A police shooting with a difference

The 2016 shooting death of Philando Castile in the course of a traffic stop by suburban Twin Cities police officer Jeronimo Yanez convulsed the Twin Cities both before and after the officer involved was acquitted earlier this summer. Castile’s death was live streamed and narrated by his girlfriend on Facebook. It was a horrifying, heartbreaking scene. A Ramsey County jury nevertheless found that Officer Yanez reasonably feared for his life at the time of the shooting.

Castile was armed and black; Yanez is “of color.” The shooing was nevertheless viewed through the racial lens to which we have grown accustomed. The day following the shooting, Minnesota Governor Mark Dayton condemned the actions by police, saying that while not all the facts were in, the force used in the traffic stop was excessive. “Would this have happened if the driver were white, if the passengers were white?” Dayton asked. “I don’t think it would have.”

On Saturday evening Minneapolis police officer Mohamed Noor shot Justine Damond in the alley behind her home in south Minneapolis. Noor has not been officially identified as the shooter, but the Star Tribune has confirmed his identity and reported it here and here. Noor’s attorney has not acknowledged Noor’s role in the events.

Damond is said by her fiancé to have called the police to investigate a possible sexual assault in progress outside their home. She emerged in her pajamas to speak to the arriving officers. No one has yet offered any possible explanation for Ms. Damond’s shooting. The state Bureau of Criminal Apprehension is investigating. It has issued a press release which simply states: “At one point, an officer fired their [sic] weapon, fatally striking a woman.”

Ms. Damond is originally from Sydney, Australia. She was engaged to be married to a Minneapolis man. The story is page-one news both in Minneapolis and in Sydney. It is devastating.

By contrast with his performance in the Castile case, Governor Dayton has maintained his silence. One can only speculate why. Perhaps the governor regrets his performance in that case. Perhaps there is something different about this case.

In this case there is no heartbreaking video. In this case, moreover, the officer involved is black and the shooting victim is white. Indeed, as of March 2015, Officer Noor is the first Somali officer on the Minneapolis police force to patrol the Fifth Precinct in the city’s southwest neighborhoods. (He is one of nine Somali officers in the department.) I take it there will be no rush to judgment in this case and that we will be spared the disruptive protests featured in the Castile case. We may have to be grateful for small mercies.

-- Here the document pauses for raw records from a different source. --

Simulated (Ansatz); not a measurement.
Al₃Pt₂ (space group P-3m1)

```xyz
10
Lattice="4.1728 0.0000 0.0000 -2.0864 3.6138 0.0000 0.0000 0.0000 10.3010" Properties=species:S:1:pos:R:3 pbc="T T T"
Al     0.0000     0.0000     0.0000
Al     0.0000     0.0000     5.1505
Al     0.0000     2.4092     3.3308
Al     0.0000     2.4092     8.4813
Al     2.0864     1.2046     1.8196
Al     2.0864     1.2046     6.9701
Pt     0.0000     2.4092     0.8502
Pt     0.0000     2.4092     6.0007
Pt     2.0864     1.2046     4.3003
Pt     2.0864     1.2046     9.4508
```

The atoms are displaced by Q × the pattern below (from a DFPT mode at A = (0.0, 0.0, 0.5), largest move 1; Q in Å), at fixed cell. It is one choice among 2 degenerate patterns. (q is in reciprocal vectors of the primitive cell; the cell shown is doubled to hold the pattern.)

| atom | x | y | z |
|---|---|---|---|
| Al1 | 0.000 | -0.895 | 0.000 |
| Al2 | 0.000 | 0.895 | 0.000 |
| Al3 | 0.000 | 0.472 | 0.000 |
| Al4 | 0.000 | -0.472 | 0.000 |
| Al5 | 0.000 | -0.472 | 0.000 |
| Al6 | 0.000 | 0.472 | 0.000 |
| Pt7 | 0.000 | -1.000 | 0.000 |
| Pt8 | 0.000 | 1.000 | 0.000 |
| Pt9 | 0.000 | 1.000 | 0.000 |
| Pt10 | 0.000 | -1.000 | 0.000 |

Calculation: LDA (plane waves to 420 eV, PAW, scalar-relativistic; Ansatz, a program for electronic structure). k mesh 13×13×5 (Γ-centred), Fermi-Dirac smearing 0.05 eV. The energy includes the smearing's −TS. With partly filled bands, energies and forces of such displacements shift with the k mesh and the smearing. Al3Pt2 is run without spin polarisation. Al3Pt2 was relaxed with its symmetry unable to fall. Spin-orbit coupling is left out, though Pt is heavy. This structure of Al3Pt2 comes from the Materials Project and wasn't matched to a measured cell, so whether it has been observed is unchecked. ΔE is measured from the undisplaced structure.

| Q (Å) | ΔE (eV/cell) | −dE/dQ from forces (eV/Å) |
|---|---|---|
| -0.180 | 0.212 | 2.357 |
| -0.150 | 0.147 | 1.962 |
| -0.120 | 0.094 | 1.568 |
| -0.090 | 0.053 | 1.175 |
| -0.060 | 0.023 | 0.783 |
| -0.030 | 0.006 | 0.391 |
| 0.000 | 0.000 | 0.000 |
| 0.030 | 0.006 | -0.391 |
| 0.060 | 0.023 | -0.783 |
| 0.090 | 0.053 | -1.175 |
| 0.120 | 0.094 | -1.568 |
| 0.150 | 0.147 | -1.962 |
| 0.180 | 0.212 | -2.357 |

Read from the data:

I reached out to a trusted law enforcement source for any insight he might be able to offer. He responds: “My first thought was that it was accidental, but rumor has it [Officer Noor is] denying that it was a negligent discharge.” He adds: “If there aren’t some sort of mitigating circumstances, and I’m struggling to imagine what they could be, this may be the most egregious police shooting in my lifetime if not longer…But not many facts are known at this point and it’s hard to pass judgement before knowing more than what’s being leaked to the media.”